View Full Version : Problem with TXT Input


Balorn
05-30-2010, 02:45 AM
A lot of the things I read were originally formatted for 80-column monospace displays. I've been playing with the Extra CSS section and trying to tweak things to look right, but looking in the debug directories I discovered a major issue with the design of the TXT input plugin:

The TXT input plugin always removes whitespace from the start of the line, and has no option to leave it there.

For many things this doesn't matter, but preformatted TXT files often rely on space at the start of the line for things to look right.

I did a quick test, and starting with this source text file:
This test.
is a
a is
test. This
I got this in the html file in the debug\input folder:
<p>This test.</p>
<p>is a</p>
<p>a is</p>
<p>test. This</p>
I discovered this when I found adding "white-space: pre;" in the Custom CSS section helped with mid-line spacing but still didn't indent properly.
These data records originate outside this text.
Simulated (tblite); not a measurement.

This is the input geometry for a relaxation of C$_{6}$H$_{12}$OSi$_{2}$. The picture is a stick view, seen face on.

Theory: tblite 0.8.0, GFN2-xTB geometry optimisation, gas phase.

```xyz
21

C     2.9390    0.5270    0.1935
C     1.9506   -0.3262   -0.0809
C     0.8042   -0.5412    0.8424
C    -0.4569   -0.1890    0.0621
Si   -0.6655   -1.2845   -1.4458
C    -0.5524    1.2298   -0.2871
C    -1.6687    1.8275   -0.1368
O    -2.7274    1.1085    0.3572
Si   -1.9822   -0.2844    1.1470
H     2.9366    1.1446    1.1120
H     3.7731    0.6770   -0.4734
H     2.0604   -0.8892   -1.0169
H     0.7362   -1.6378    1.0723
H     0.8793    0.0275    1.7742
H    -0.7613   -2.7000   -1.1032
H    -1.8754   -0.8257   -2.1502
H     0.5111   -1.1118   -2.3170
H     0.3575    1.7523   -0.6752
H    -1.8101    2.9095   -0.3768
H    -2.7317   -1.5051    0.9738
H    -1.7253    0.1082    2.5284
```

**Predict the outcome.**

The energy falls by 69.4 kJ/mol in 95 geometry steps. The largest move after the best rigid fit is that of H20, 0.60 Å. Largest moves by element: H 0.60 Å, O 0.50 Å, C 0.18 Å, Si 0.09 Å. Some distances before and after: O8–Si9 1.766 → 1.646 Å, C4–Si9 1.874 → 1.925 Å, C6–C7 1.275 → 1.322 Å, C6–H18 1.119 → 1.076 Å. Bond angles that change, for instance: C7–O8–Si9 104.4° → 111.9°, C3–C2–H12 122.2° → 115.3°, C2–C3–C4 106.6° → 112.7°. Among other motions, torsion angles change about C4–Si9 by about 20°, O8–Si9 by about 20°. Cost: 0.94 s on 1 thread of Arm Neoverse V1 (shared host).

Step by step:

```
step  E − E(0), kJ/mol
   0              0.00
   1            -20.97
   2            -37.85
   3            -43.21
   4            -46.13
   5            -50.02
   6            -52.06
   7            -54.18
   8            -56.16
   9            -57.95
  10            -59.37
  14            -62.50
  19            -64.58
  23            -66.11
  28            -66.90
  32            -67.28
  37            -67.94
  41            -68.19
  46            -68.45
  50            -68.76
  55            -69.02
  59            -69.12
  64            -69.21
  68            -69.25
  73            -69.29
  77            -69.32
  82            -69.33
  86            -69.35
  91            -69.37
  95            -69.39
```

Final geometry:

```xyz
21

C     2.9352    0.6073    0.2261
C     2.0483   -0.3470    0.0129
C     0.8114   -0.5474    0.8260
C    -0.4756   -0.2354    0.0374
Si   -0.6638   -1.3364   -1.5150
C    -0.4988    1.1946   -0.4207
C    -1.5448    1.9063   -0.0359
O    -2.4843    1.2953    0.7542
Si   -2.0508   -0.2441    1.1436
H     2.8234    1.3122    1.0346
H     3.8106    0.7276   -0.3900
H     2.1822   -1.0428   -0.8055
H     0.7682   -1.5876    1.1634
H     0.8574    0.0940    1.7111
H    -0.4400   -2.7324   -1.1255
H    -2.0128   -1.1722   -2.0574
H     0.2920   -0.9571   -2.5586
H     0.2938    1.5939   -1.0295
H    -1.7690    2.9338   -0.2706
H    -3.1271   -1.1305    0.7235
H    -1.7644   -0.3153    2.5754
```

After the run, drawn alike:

There really needs to be an option for TXT input to not strip leading spaces, so we can have them be included in later steps of conversion.

mrmikel
05-30-2010, 07:02 AM
You might try converting to html and convert significant spaces to non breaking spaces and see if that helps. You can use sigil for editing if you are making epubs.

DoctorOhh
05-30-2010, 11:07 AM
The TXT input plugin always removes whitespace from the start of the line, and has no option to leave it there.

For many things this doesn't matter, but preformatted TXT files often rely on space at the start of the line for things to look right.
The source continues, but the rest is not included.